First of all, what a disorganized article. Who the hell edited this?
Secondly, the article surmises that the kernel is the problem, which seems right. Then it makes a leap to state that the way to do this is to write your own driver.
Who said? I certainly don't agree. You are still running a multi-user kernel, but you've now sacrificed its stability by running a parallel network stack. Linux wasn't written to work in that way and it's hard to know what you're getting into when you subvert your OS in that way. This article would be much better if it talked about other options out there. For example..

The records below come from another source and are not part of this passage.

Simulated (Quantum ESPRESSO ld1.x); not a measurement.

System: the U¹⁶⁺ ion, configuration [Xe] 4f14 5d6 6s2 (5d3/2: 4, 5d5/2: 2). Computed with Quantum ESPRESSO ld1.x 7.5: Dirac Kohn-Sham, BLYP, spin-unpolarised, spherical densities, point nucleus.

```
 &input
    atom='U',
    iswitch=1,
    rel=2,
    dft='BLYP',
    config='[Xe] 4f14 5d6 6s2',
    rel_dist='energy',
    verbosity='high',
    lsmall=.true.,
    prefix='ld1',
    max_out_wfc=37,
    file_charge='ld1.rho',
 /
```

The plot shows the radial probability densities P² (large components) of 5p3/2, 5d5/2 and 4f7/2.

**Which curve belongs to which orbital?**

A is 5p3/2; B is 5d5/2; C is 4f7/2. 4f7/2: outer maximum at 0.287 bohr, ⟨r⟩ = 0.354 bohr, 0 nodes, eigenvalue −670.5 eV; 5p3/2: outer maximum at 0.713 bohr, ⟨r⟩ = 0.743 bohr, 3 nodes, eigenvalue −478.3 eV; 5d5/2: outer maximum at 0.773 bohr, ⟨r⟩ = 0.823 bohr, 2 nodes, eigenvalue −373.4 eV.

Why not take out the middle-man entirely with something like OpenMirage (http://www.openmirage.org/)? Get rid of the lowest-common-denominator performance you get using a general-purpose OS and make your application the OS. Link in whatever OS-like services (network, filesystem, etc) you may need. Talk to the hardware directly without going through a middle-man and without ugly hacks.
Well, he's mostly suggesting using a user-space networking stack provided by your vendor (Intel's DPDK). But writing your own userspace driver from scratch is actually very simple -- I've done it for Intel's 1Gbps and 10Gbps cards before the DPDK was made publicly available. We're talking ~1000 lines of user-space code, and less than a month of work. Writing your own userspace networking stack is of course more complicated, depending on exactly which level of protocol support you need. Supporting say ARP or EtherChannel is trivial, while a production quality and interoperable TCP stack will be man-years of work.
But having written systems doing 10M TCP connections at 10Gbps, I strongly believe that you want to relegate the kernel into the role of a management system. Having the system split across the kernel and user-space will lead to unacceptable performance, pretty much no matter where you split things. And having the full application in the kernel would be a nightmare for development, debugging, and deployment. (And I sure as hell am not going to choose a pre-alpha research project over Linux as the base of telecoms systems.)
> First of all, what a disorganized article. Who the hell edited this?
I have to agree. It didn't really turn out as well as I wanted. The talk is really good, but I could never make this read smoothly.
Fortunately I think the content is excellent and that will hopefully save the day.
My take is along the lines of the earlier embedded systems comment. This is the sort of thing you would have done in a real-time OS snagging packets directly in an ISR and queuing them to a task for later processing. The processor and memory suggestions are just common practice in that arena.
But that kind of sucks for numerous reasons. It's great having a widely supported OS that you can leverage while replacing the bits you need to meet your goals. That's pretty genius in my book.
>I have to agree. It didn't really turn out as well as I wanted. The talk is really good, but I could never make this read smoothly.
Props for stepping forward and saying this :-)
I think it has to do with that you're trying to capture the content of a talk largely by presenting the bullet points from that talk's slide deck, but in doing so miss a lot of context that came from the presentation.
Your summary at the bottom is great -- I think it should be the whole article. This would offer viewers a snapshot of what they can expect out of the video so that they don't miss anything (for example, a very common takeaway I'm seeing from this and from people I show it to is that this is "just" a network stack hack -- no mention of his proposal for multi-core optimization, etc).
There is another one alternative, rump kernel, mentioned in commentary to original posting about "direct" network processing. The recent development was discussed in LuaJIT mailinglist recently (the thread is interesting by all means in "minus OS" context by the way)
The answer is right there in the article:
"Yet, what you have is code running on Linux that you can debug normally, it’s not some sort of weird hardware system that you need custom engineer for. You get the performance of custom hardware that you would expect for your data plane, but with your familiar programming and development environment."
Maybe Mirage will pan out, but for right now it's in the pre-alpha stage. We've heard about the glories of microkernals before (GNU Hurd, anyone?).
I see. So the argument is that because something that was considered crazy panned out against the odds, therefore everything considered crazy is actually a good bet?
That seems like dubious logic.
Also unlike Google's bet on commodity hardware, I don't see the millions of dollars of savings to be had if the micro-kernel idea works out. At best you'll get an incremental performance benefit and easier debugging. It'd be different if there were no open source OSes and so rolling your own was the only alternative to paying millions in licensing fees.